It didn't add up to me. But I told myself it was some sort of fluke. Other players were hurt at different times on both teams, and impact stats are noisy. Ultimately, I had been SO SURE that Kareem was better that I still voted Kareem over Walton in both years. But a seed was planted, and later the much longer Wilt vs Russell debates helped that seed to grow.

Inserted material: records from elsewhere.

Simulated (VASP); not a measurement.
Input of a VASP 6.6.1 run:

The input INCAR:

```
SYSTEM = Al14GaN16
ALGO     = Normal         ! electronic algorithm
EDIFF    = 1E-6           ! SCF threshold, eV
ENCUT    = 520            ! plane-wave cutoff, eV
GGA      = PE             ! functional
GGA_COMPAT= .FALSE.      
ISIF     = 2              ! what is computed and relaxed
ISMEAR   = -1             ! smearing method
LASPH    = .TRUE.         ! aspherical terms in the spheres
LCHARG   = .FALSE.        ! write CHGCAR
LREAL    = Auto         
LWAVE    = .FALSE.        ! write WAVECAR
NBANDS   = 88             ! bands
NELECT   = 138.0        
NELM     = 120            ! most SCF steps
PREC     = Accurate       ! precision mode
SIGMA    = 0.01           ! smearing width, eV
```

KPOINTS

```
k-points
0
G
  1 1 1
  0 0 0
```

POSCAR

By the end of the RPoY project I had worked my way to a new default setting...that Russell (and for the brief time he was healthy) Walton really were both all-history level impact players. And that Kareem and Wilt were both high impact guys as well, but not AS high as their rivals and that their impact was overstated because of their ability to put major points on the board.
Revolution.
Kareem, Wilt & a ceiling on teams w/ volume-scoring bigs?Doc MJ often talks about how it's optimal for a team's primary offensive threat to be a perimeter player (just as it's optimal for the defensive anchor to be a big man). However, usually Kareem, Shaq and maybe Hakeem are held up as the exception that proves the rule. Even Wilt, for all his awesome scoring, won his championships in years where he wasn't volume scoring.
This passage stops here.